EDGAR MEYER TRIO
With Tessa Lark & Joshua Roman
From the start of his career, Oak Ridge, Tennessee native Edgar Meyer both pursued and excelled in two seemingly incongruous musical traditions: classical music and bluegrass. Of course, both disciplines require stellar instrumental technique, but apart from Meyer’s acolyte and frequent collaborator mandolinist Chris Thile, another bluegrass-and-beyond virtuoso, it’s not a hybrid we often encounter, especially when the two tracks seem to run parallel for so many years. In fact, Meyer is more often involved with dynamic cross-pollinations than straight old-time music.
Over the decades he’s jumped from involvement in the progressive bluegrass scene of the 1980s, where he worked with the likes of Béla Fleck and Jerry Douglas, to exploring the commonalities of Indian classical music and country with the great slide guitarist V.M. Bhatt, to tackling the music of Schubert alongside pianist Emmanuel Ax, to forging a mix of classical and rural music with cellist Yo-Yo Ma and fiddler Mark O’Connor on the acclaimed 1996 album Appalachia Waltz. More recently he’s balanced mad bluegrass chops with chamber music sophistication as part of the popular Goat Rodeo project with Ma, Thile, and fiddler Stuart Duncan.

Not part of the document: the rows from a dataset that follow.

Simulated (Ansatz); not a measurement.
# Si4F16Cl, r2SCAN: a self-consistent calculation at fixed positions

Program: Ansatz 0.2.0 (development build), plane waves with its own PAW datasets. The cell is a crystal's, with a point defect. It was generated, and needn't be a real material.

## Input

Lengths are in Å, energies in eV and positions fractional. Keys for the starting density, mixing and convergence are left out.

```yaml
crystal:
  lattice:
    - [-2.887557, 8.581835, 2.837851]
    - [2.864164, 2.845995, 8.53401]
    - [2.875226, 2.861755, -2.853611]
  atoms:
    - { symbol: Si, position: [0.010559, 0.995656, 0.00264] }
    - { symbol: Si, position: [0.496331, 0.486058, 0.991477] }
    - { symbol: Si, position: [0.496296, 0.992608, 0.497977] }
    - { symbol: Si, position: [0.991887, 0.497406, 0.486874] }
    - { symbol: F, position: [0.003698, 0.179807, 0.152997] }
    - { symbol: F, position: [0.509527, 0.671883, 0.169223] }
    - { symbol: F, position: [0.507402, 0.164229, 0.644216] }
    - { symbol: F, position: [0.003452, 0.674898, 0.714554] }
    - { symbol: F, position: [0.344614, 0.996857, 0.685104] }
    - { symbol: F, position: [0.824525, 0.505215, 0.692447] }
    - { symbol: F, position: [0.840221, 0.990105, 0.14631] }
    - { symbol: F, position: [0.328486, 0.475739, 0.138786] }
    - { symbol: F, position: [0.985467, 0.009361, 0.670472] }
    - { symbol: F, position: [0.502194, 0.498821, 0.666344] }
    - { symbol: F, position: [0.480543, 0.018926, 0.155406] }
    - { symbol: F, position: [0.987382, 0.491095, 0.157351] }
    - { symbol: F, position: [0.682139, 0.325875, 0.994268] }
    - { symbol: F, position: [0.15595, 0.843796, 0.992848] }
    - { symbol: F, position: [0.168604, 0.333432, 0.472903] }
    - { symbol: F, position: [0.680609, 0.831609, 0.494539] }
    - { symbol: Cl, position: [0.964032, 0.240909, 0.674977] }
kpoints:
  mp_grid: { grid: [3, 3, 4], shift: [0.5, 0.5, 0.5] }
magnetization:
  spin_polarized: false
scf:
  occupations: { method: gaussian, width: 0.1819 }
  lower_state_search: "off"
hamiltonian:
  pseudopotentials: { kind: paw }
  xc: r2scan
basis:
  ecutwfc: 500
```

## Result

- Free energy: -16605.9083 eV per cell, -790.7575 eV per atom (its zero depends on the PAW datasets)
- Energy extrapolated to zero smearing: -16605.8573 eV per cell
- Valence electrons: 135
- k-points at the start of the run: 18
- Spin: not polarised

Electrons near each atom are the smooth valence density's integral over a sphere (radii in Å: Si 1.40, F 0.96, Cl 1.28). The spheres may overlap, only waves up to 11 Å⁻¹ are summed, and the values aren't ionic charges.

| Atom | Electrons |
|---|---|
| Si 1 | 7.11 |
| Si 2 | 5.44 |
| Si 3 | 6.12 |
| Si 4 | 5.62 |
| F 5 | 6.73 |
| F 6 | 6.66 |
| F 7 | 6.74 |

At Big Ears, Meyer leads a trio with classical cellist Joshua Roman, the former principal cellist at the Seattle Symphony—at the age of 22!—with whom he’s performed his own compositions, and violinist Tessa Lark, a next generation classical musician with a deep investment in bluegrass tradition, who combines the two on an album mixing Ysaÿe and Bartók with Sierra Hull and Meyer. The repertoire will focus on trio music by Meyer, but don’t be surprised if a little Bach turns up.